He stands up, arms outstretched, to demonstrate how the huge Hercules cargo plane, in which he was a passenger, suddenly shot up as it dropped 16 tonnes of emergency food from 400ft to the starving Sudanese. Apparently, in this delicate manoeuvre, the aircraft and everyone on board experiences an immediate and dramatic loss of gravity. "Suddenly you are just floating in the back," says Morrissey, as delighted as the sitcom's Tony was after he finally managed to bed Debs.
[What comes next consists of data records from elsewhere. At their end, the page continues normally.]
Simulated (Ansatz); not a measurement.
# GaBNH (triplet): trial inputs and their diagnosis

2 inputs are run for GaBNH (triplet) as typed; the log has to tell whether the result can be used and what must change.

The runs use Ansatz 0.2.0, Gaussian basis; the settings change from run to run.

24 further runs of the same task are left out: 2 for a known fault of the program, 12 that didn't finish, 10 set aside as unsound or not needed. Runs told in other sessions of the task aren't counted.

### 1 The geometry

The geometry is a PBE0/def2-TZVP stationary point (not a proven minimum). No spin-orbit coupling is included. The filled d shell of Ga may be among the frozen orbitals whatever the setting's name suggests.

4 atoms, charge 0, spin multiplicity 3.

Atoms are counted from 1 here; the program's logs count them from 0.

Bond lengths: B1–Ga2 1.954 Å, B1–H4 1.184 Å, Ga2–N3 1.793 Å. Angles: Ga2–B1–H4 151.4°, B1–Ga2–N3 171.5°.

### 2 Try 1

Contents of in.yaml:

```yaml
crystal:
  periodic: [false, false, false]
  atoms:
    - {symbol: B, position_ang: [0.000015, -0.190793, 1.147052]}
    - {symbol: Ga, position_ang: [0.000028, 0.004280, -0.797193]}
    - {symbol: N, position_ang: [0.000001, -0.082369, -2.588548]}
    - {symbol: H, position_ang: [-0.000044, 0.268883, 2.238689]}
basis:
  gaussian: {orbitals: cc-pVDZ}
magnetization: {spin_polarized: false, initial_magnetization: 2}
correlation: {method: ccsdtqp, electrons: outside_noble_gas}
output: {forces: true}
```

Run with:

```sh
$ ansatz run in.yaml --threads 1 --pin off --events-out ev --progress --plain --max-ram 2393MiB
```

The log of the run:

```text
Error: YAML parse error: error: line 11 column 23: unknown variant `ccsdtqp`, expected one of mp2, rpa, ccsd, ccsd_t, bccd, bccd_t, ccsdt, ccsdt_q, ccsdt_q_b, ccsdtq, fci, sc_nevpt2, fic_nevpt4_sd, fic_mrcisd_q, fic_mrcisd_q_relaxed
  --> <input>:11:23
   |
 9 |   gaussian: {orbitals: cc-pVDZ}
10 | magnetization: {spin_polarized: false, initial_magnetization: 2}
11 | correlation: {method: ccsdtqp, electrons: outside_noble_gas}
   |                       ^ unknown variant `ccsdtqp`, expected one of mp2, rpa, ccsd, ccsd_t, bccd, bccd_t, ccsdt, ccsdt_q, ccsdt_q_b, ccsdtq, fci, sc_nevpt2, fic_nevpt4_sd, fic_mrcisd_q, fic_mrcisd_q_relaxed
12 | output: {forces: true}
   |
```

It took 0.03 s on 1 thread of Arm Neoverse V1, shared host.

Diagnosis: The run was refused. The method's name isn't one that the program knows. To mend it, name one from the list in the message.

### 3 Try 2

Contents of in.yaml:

Celebrities and charity appeals. It's hardly a new phenomenon. Most often they jet into the war zone, cuddle a few starving babies during an emotional TV plea for money and, mission accomplished, they jet off for the nearest five-star hotel. But as patron of War Child, Morrissey is a different sort of celebrity supporter. He stays over. He rolls up his sleeves. He gets his hands dirty. "Basically he mucks in," says Johnie McGlade, War Child's emergency relief co-ordinator and a close friend of the actor. In Sudan, last year, and Kosovo, this year, Morrissey spent a week on the ground, away from the cameras, seeing conditions for himself. And he lived every minute to the full.

It was his friendship with Irishman McGlade that led to Morrissey becoming a War Child patron. Actors may have a reputation for self-absorption but in the pub it seems that Morrissey was always more interested in McGlade's work than the angst of being an a-c-t-o-r.

Morrissey, the comic actor, clearly has a bit of the aid worker in him while McGlade, the relief worker, is a born comedian. Reminiscing together, they reel off a store of Kosovo stories, including their near-fatal car crash after an unfortunate encounter with an inept local driver.

On another occasion, Morrissey recalls sitting bolt upright in his tent in the dark after a sudden burst of gunfire. "No problem," he says, imitating the thick Albanian accent of a swaggering local security guard, who added, with perverse delight, when he saw Morrissey's alarm: "It is only a fox. How do you say in English? You great big homosexual."

In the flesh, Morrissey, who is 37, looks thin, gangly and older than the fresh-faced, carefree Tony. And it quickly transpires that behind the laughs the actor is more serious and infinitely more intelligent than his on-screen persona might suggest. Certainly, there seems to be more to his support for War Child than laddish frontier excitement.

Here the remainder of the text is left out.